Why Do Investors Under-Perform? November, 1999.

As a group, individual investors apparently do far worse than professionals, far worse than the market average. The National Association of Investment Clubs reports that investment club members scored an average annual return of 12.4% for the ten years from 1988 through 1998. The average annual return of the S&P 500 was fully 50% better at 19.2%. 

It might be helpful if we could discover why that is. What do individual investors do that's so different from the professionals they're competing against?

It would seem that near the top of the list might be that professionals have a specific investment style, including both an entry and exit plan (to take their profits) that they pretty well stick with.

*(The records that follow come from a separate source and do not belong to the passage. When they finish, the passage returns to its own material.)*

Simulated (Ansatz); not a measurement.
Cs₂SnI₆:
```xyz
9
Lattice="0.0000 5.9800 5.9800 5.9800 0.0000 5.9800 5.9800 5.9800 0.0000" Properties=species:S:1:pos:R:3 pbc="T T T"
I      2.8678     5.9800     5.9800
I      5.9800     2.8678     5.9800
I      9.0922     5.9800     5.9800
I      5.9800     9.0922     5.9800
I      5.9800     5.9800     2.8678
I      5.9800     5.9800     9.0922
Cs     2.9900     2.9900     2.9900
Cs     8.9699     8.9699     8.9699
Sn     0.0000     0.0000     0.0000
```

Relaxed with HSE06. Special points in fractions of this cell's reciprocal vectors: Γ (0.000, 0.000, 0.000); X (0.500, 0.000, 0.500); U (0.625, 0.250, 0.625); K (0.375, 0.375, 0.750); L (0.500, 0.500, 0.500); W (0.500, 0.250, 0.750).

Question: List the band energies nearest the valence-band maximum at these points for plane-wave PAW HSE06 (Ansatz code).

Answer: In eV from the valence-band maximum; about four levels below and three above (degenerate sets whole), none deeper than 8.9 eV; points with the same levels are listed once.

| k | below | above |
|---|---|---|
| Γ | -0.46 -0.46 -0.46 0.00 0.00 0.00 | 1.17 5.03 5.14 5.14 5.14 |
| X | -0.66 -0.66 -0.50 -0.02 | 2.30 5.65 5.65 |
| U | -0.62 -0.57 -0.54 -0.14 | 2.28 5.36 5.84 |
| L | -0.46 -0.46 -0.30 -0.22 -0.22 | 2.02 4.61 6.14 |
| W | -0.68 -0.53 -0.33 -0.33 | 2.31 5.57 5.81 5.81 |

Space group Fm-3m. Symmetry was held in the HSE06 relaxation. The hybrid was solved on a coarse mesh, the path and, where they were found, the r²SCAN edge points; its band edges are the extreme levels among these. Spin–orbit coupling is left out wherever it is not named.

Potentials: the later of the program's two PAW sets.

Meanwhile, most individuals seem to have no strategy or plan at all. One week they buy Qxxxxy because they happen to catch a brokerage firm spokesman saying that although the stock was up 1000% in 1999 and selling at 200 times earnings, it should move still higher (momentum investing). The next week they read a magazine columnist who likes Xyyyy because it's down 50%, selling at a low price/earnings ratio and below its book value (value investing), and that sounds good. The following week they read a book about the strategy of buying "the dogs of the Dow", so they buy some of those. There is always something that makes the grass look greener on the other side of the street.

They subscribe to four newsletters, each with a different investment strategy, and try to follow parts of all four, then spend hours watching financial TV, taking tips from a parade of mutual fund managers, each successfully following their own strategy, but touting a different strategy and holdings than that of the previous guest, or the one that comes after. 

They surf the investment websites picking up tips, usually totally un-related, here and there, and even tune in to chat rooms to see what tips other individual investors have picked up and are passing along.

If it can even be remembered which strategy seemed attractive when each stock was purchased, it would still require juggling numerous different strategies to manage the portfolio through various market conditions. Professionals, working at it full time, seem to find it challenging enough to manage one strategy.

A second problem seems to be in the area of an exit plan or time horizon.

Ask most investors what their time horizon or exit plan is and they'll say they're buy and hold investors, in for the long haul, ready to hold through whatever comes along.

But look at their portfolios and you'll find that every stock they ever owned they sold when it disappointed them by declining. Every market they were ever in they sold out of when it surprised them with a big decline. Japan, Asia, Mexico, Latin America, (the U.S. in 1987 and 1990). Every high-flying sector they were ever in was sold when it shocked them by being just as cyclical as any other. Technology (several times), biotech, airlines, casinos, entertainment, healthcare, etc. 

Every investment style they ever adopted, sector funds, small cap value funds, emerging market funds, managed growth, etc. was abandoned after they under-performed for six months to a couple of years, and some other style came along.

Ask why they still consider themselves buy and hold investors even though they've never held through any declines and waited for the stock or sector or market to come back, and they'll say something like, "Well, it just went down so much I realized it wasn't something to hold. And there were other things that were doing better." (That's the way it always is with buy and hold).

There are many strategies and approaches to the market that work. Even buy and hold works in theory (if one could actually hold through the pain, then wait for the market to come back, and if one could know that his or her specific holdings would come back when the indexes that 'prove' the theory come back).

But a hodge-podge of numerous strategies is actually a lack of a strategy. It, coupled with a lack of risk management, is only liable to work in a rising market. We suspect that's the biggest reason why individual investors are beating the professionals and mutual funds over the last year or two, while significantly under-performing them over the last 10 years.